Coppell Observer: How to be ungrateful like a pro

Gwynevere Bonacci

At Coppell High School, many students are not grateful for what they have, and instead complain endlessly about minor inconveniences. The Sidekick copy editor Pramika Kadari discusses why CHS students should be more grateful through satire.

Pramika Kadari, Copy Editor

Coppell Observer is a humorous weekly column about life as a teenager. Please be warned that any and all sass is due to the writers’ similar situation as teenagers (even though we feel so much older). You, the reader, should not take any of these words seriously. Seriously. If this article makes you laugh, leave a comment.
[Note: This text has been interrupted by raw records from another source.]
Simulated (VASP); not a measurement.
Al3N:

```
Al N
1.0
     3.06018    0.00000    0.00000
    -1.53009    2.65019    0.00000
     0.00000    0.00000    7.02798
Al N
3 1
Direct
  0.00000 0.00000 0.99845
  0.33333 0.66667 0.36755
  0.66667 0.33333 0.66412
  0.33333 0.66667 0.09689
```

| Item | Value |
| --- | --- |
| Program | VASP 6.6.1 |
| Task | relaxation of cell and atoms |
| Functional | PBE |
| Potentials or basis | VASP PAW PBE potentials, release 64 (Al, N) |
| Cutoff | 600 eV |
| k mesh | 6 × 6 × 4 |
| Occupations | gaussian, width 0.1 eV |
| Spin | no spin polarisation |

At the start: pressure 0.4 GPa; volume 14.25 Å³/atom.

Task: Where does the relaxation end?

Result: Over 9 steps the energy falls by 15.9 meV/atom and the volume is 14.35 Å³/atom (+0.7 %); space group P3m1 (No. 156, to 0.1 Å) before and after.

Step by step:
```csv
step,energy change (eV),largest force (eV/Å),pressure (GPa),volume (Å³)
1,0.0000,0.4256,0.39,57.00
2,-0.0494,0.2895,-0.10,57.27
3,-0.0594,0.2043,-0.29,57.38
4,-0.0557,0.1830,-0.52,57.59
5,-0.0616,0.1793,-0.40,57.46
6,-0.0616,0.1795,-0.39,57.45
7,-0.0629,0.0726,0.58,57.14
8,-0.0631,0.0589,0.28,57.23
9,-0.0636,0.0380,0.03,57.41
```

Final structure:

As a Coppell High School student, you cannot go a day without hearing someone bash our school – the inhumanely disgusting cafeteria food, appallingly crowded parent loop and wickedly stressful classes are only a portion of the unforgivable abuses CHS condemns us to.

 

Of course, it’s not enough that our cafeteria offers a multitude of various foods each day, or that the C-store is full of widely-loved snacks and beverages. Who could possibly be satisfied with that? Definitely not us privileged Coppell children. We expect five-star cuisine at our fingertips everyday, and waiters to deliver it to our tables so we don’t have to hurt our precious legs standing in line.

 

Exemptions and retesting could never balance out the pure torture CHS classes put us through. Yeah, it’s true students in other schools don’t ever get even one exemption, but obviously we still have the right to complain about not getting exempt from every single exam. We’re special.

 

Why does CHS think retesting up to only an 80 percent is fine? We should be able to retest to a 200 percent! Don’t they know how stressed we are? Even if a bunch of other districts don’t have retesting at all, we’re still more stressed than any other students in any other school.

 

IB, GT, blended-style and dual credit classes all provide unique learning styles most other students across the nation do not get offered, but why would that mean CHS isn’t a terrible school? The plethora of opportunities this school grants us is nothing to be grateful for.

 

Instead of mentioning the wonderfully large size of our student parking lot compared to other schools’ lots, we should all make a fuss about how crowded the area is when we’re trying to drive home after school. Forget the kids who can’t afford a car and have to ride the noisy, stuffed bus for an hour before reaching their house. Forget the less-fortunate schools in there areas that don’t even have space for student parking. We need to be home in time to procrastinate by binging Netflix, before proceeding to complain about the ruthless load of homework CHS punishes us with.

 

To sum it up, CHS is the most atrociously abhorrent place to be on this entire planet. No one has it worse than CHS students.